The Restoring Honor Rally was not political, but there was a general frustration over the current Congress and the Obama administration among the crowd and myself, especially with the continuing expansion of government, rising unemployment and ballooning debt. The rally was also not about Beck, Palin, Republicans, Democrats, or the Tea Party. This rally was about Honor. Period. Honor to our troops and veterans. Honor to our freedoms. Honor to God. Honor to the Constitution. Honor for our country.
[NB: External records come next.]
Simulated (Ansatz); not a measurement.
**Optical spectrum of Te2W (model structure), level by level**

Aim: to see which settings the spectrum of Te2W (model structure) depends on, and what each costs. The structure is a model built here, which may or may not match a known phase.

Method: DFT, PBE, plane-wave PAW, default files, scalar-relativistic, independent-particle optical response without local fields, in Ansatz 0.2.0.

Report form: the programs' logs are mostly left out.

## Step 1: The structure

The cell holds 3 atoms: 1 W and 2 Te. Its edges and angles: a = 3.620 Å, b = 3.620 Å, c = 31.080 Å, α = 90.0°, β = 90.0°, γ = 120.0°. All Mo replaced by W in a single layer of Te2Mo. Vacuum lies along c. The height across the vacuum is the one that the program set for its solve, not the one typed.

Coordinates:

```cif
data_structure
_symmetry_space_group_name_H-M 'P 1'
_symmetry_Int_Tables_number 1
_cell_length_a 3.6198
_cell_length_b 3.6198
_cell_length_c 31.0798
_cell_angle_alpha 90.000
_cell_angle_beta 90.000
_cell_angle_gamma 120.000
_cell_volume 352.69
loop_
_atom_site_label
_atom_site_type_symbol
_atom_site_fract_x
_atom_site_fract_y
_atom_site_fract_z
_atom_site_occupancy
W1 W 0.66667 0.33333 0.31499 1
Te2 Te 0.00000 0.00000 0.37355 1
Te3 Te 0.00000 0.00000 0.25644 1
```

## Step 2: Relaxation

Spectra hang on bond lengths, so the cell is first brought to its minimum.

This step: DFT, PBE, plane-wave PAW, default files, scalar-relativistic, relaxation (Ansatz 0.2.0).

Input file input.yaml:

The Lincoln Memorial area was packed. I met up with a friend from Minnesota and her friends. We weren’t near any JumboTrons or speakers but it didn’t matter. My friend and I walked within the crowd to see and hear the event. For me, it was about being part of a moment in history, gathering with people who want to restore America. The Restoring Honor event to me was a celebration of the freedoms and choices that are available to all of us, courtesy of our noble heroes. I don’t like crowds and yet there I was smack in the middle of between 300,000 and 600,000 people. But I wasn’t anxious. I was with people who weren’t angry but rejoicing in the day. The weather was perfect, the speeches were inspiring, and I had a goosebumps moment when I got to the top of the Memorial to look out across the National Mall. Talk about amazing! It was so awesome seeing such a massive group assembling peacefully. It was a moment when I felt so blessed to be an American.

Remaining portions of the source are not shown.